If tough times let you know who your real friends are, the Overture Center must be feeling very lonely right now. $28 million in the hole, with creditors calling and its trust fund gone, the Overture is running out of options. From the beginning, Madison has tried to have the best of both worlds and enjoy the use of the Overture Center while someone else owned it. By now, it is obvious that there will be a day of reckoning, yet the city has turned down each and every opportunity to get involved and prevent the crisis. Each time we do so, the future challenges mount. It is time for us to take our heads out of the sand and solve this before it gets any worse.
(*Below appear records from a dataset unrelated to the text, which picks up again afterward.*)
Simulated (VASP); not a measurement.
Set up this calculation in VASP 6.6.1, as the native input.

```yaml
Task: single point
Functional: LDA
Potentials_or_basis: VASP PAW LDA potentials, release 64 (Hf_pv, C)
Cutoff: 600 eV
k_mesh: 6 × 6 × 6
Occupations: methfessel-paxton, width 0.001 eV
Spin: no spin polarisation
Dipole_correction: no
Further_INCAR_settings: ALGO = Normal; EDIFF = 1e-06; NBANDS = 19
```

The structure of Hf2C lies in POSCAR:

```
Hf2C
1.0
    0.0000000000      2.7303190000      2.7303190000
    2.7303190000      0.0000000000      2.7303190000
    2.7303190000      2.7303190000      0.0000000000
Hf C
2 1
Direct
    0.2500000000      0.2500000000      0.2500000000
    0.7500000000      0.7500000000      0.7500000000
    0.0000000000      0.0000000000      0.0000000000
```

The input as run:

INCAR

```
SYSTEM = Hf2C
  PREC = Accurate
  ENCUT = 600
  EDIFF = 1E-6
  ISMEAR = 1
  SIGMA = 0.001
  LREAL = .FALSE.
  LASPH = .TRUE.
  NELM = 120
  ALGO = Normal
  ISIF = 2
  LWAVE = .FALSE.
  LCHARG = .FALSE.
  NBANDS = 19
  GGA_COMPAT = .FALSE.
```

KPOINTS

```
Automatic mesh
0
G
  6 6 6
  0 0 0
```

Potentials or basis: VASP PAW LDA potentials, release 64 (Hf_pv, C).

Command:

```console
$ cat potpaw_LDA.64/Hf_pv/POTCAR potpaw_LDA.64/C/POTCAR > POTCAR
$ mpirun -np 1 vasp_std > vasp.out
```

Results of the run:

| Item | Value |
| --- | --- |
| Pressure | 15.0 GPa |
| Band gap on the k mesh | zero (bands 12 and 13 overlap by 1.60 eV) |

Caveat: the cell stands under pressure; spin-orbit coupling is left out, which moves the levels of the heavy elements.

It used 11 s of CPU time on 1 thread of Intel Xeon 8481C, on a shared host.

Some history is in order. The Overture Center is the result of a series of gifts from Jerry Frautschi. Frautschi decided Madison should have an unequaled arts facility, and that money should not be a barrier. Ultimately, he gave $205 million. All along, he was honest: This was a gift to all of us, and his involvement would end when the building was done, so it was up to us as a city to decide how to prepare for the future of the Overture. To help us, he gave more money than was needed to build it. We chose to use this as a trust fund, which would both pay off a loan for construction and defray the operating costs. The details of the trust fund are well-reported elsewhere, but the gist of it is the returns did not meet what was needed, — even after the City Council approved a 2005 refinancing — and in 2008 the trust was liquidated, leaving $28 million still to pay. Most of this debt will remain when the Overture runs out of reserves in 2011.
We as a city took Frautschi’s gift and gambled in the stock market. The first try was reasonable. However, when we lost, instead of stopping we used what was left to double-down in 2005. Not surprisingly, we lost again, but now the city leadership thinks that we can just walk away with no consequences. This is as outrageous as the Wall Street CEOs who risked and lost billions and still got bonuses while the taxpayers bailed them out. In the Overture’s case, it was the taxpayers who took the risk, and the taxpayers who have an obligation to own up to their responsibilities.
Mayor Cieslewicz deserves some credit here. He was, nearly alone, strongly opposed to the 2005 refinancing because he rightly viewed it as risky. The refinancing plan could not tolerate a faltering economy in its first few years, and it should have been obvious that with three years of Bush to go trying times were still ahead. The Mayor’s plan would have used the trust fund to pay off all of the debt and have the city own Overture free and clear. The Mayor, more than anyone else, has earned the right to say “I told you so” and leave us to pick up the pieces. Unfortunately for the Mayor, that can’t be an option for our elected leaders.
All along, the plan has been for the city or some other public body to own the Overture Center once the construction debt was paid off. The Overture Center recently presented a plan to pay off the remaining debt, which the Mayor pronounced “dead on arrival”. He was right. It was a terrible plan, but it was only a terrible plan because the city refuses to get involved. The entire city leadership calls the remaining construction debt a problem that the banks and Overture have to work out. Furthermore, the leadership insists that we really don’t have anything to worry about, because no matter what happens, Overture will remain. As one City Council candidate said, “It’s not like they can put it on a truck and move it to Chicago.”
There are real risks of not doing anything. If the banks foreclose on Overture, our “public” facility ceases to be public. If the banks own Overture, we lose our say in its future. We would likely get that say back, but under what terms? How many more times are we willing to gamble the future of the Overture?
The city can get involved without taking responsibility for all of the remaining construction debt, but we shouldn’t rule out putting taxpayer money into the solution. After all, it was our choice that the debt still exists. The city’s willingness to put money in will send a signal to other benefactors that their future donations will not go to waste and the Overture saga will finally be over. In the end, we want the city to have some role in the Overture. Every time we let someone else shape its destiny, things get worse.
Erik Paulson ([email protected]) is a Ph.D. student majoring in computer science.